Investigating the Future Potential of an Upgraded ALMA to Image Planet Forming Disks at Sub-au Scales

TL;DR

An upgraded ALMA with extended baselines could significantly improve imaging of protoplanetary disk substructures at sub-au scales, enabling detection of Earth-mass planets and their effects on disk morphology.

Contribution

This study demonstrates the potential of a proposed ALMA upgrade to resolve and detect disk features caused by Earth-mass planets at close orbital distances.

Findings

Extended ALMA can detect super-Earth gaps at 1 au.

Earth-mass planets at 2-3 au produce observable disk structures.

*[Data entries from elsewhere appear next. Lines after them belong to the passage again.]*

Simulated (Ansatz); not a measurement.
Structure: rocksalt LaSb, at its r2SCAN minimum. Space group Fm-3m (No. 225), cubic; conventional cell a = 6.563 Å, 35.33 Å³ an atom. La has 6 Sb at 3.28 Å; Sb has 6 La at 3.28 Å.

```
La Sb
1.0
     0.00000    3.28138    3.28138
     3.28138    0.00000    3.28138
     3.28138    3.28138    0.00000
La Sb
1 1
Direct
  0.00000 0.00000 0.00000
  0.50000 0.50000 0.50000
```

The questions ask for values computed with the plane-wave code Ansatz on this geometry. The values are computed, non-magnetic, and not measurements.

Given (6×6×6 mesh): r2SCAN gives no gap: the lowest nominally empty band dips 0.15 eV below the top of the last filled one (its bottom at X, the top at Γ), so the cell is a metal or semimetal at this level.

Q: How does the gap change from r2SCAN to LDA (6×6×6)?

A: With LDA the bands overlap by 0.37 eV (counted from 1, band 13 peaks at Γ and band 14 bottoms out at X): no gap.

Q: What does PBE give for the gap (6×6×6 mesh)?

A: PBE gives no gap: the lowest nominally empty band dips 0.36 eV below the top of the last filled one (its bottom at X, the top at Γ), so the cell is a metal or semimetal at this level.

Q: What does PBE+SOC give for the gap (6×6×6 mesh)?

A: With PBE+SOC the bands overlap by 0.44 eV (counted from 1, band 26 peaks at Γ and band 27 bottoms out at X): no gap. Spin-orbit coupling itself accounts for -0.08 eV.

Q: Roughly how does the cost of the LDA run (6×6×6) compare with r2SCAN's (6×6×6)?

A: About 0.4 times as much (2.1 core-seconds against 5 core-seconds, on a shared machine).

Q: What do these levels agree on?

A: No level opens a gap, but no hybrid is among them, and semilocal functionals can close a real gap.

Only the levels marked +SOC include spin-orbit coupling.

Simulations show improved resolution enables new planet formation insights.

Abstract

In recent years, ALMA has been able to observe large-scale substructures within protoplanetary disks. Comparison with the predictions from models of planet-disk interaction has indicated that most of these disk substructures can be explained by the presence of planets with the mass of Neptune or larger at orbital radii of $\approx 5 - 100$ au. Better resolution is needed to observe structures closer to the star, where terrestrial planets are expected to form, as well as structures opened by planets with masses lower than Neptune. We investigate the capabilities of a possible extension to ALMA that would double the longest baseline lengths in the array to detect and resolve disk substructures opened by Earth-mass and Super Earth planets at orbital radii of $1-5$ au. By simulating observations of a family of disk models using this extended configuration in ALMA Bands 6 and 7, we show that an upgraded ALMA would detect gaps in disks formed by super-Earths as close as 1 au, as well as Earth-mass planets down to $2-3$ au from the young host stars in nearby star forming regions.